[ann] CGI Link Checker 0.1

Tue Jul 13 10:59:28 EDT 2004

On Tue, 13 Jul 2004, Adayapalam Appaiah Kumaraswamy wrote:

> Dear Python users,
> I am new to Python. As I learnt a bit more on coding in Python, I
> decided to try out a simple project: to write a CGI script in Python to
> check links on a single HTML page on the web. Although I am just a hobby
> programmer, I thought I could show it to others and ask for their 
> comments and suggestions. It is my first CGI script as well as my first 
> Python application, so you might find the coding immature. Please do 
> correct me wherever necessary.

First off, good job for a first script! The interface looks very 
professional, and your code is very clean.

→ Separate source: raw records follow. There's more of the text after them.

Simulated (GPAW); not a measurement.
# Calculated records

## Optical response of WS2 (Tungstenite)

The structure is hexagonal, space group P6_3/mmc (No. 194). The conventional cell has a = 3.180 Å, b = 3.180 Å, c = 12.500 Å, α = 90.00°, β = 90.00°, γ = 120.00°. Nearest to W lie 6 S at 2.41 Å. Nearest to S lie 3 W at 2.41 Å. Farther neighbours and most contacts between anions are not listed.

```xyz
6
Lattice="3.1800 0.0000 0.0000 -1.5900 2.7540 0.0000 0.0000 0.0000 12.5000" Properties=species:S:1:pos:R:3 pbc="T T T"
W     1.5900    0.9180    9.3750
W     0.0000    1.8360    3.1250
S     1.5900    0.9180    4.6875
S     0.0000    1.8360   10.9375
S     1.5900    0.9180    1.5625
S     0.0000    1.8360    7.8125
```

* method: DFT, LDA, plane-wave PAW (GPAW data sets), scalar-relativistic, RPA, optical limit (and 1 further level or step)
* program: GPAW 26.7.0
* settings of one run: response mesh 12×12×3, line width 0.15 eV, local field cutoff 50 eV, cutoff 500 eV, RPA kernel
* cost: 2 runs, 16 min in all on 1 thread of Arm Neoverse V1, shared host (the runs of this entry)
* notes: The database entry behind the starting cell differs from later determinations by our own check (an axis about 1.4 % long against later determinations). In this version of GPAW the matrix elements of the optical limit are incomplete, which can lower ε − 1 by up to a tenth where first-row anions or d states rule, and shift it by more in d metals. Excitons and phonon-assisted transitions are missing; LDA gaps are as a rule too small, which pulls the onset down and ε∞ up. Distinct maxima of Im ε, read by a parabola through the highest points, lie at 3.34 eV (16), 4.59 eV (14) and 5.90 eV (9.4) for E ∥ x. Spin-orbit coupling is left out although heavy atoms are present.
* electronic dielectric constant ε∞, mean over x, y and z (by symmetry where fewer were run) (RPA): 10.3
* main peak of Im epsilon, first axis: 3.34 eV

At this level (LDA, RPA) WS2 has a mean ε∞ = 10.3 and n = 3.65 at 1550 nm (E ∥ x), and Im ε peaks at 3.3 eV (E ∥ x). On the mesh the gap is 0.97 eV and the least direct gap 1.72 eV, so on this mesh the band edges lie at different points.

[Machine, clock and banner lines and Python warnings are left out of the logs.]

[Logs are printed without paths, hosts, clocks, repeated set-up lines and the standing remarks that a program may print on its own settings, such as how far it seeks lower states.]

> I had to face the following problems:
> 
> 1.Delayed responses for large pages: I worked around this by flushing
> sys.stdout after every three links checked; that might lead to
> inefficiency, but it does throw the results three at a time to the
> impatient user. Otherwise, the Python interpreter would wait until the
> output buffer is filled till dumping it to the web server's output.

You could probably flush the buffer after each link is checked; this 
shouldn't cause any noticable overhead (the time spent checking the links 
will greatly overshadow the time spent flushing the buffer), but that's 
assuming the web server doesn't do any per-buffer-flush processing (which 
it might, if you are using server-side-includes).

> 2.Slow: I don't know how to make the script perform better. I've tried
> to look into the code to make it run faster, but I couldn't do so.

For the same reason as above (time is spent mostly checking the links) I
don't think tweaking the code will help much in this case. I was going to 
suggest checking if urllib2 uses read-ahead buffering, but a quick check 
reveals it doesn't do any... perhaps the culprit is in the HTML parsing?

> 3.HTML parsing: I have made no attempt to (and I do not propose to)
> check pages with incorrect HTML/XHTML. This means that if the Python
> HTMLParser fails, my script exits gracefully. An example of invalid HTML
> is http://www.yahoo.com/.

I've seen the BeautifulSoup module recommended before as a parser that
will gracefully handle malformed HTML. It may even be faster than
HTMLParser (but this is just a guess).  The homepage is
http://www.crummy.com/software/BeautifulSoup/, but it doesn't seem to be
up right now.

> Finally, since this is my first Python program, I might not have
> properly adapted to the style of programming experienced Python users
> may be accustomed to. So, I request you to please correct me in this
> regard as well.

No corrections needed :)